Odanaka visits skate parks in nearby cities and often skates near

her Top of the World home, though she sticks to the smaller hills.

"I've never charged Park Avenue or anything like that, though I've

been tempted," she said.

She also skates inside.

"I keep the wheels clean," she said. "After all, I am a mom."

Looking for other moms to ride with, Odanaka founded the

International Society of Skateboarding Moms. The group held its first

Mighty Mama Skate-O-Rama on Mother's Day, and though many are Orange

County denizens, women from as far away as Argentina and the

Netherlands, have signed on to the group, Odanaka said.

Her 8-year-old son has not become an avid skateboarder, though her

husband Paul keeps two boards in his car.

In North Laguna, riding is a family affair for skater mom Sunny

Elizabeth and her three daughters, two of whom skate competitively.

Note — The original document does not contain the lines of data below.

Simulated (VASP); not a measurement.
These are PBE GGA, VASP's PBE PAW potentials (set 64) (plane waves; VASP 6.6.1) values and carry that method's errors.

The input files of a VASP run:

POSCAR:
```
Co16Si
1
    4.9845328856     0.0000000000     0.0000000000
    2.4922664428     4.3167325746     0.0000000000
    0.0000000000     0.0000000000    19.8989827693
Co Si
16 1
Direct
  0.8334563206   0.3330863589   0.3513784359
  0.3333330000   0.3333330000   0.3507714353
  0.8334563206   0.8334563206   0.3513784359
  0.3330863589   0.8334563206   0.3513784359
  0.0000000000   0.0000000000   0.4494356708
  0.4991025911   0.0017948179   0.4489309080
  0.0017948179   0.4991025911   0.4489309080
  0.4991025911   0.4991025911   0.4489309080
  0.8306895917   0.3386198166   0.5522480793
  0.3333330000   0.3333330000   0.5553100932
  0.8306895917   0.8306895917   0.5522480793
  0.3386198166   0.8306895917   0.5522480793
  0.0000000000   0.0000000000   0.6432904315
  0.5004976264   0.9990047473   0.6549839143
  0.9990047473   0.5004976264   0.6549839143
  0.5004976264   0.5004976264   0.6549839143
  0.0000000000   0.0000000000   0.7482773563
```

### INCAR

The family traveled to San Francisco to participate in the All

Girl Skate Jam over the Independence Day weekend, Elizabeth said. Her

youngest daughter, 9-year-old Caity, took second place in her

division.

Caity started skating when she was 3-years-old, after a

psychiatrist recommended to Elizabeth that Caity take Ritalin.

"I said, 'No way man, we're going to go skateboarding,'" Elizabeth

said.

Elizabeth skated as a teenager and got back into the sport when

Caitlin started. Elizabeth's older daughters, 15-year-old Carly and

17-year-old Vienna, took up skating around the same time.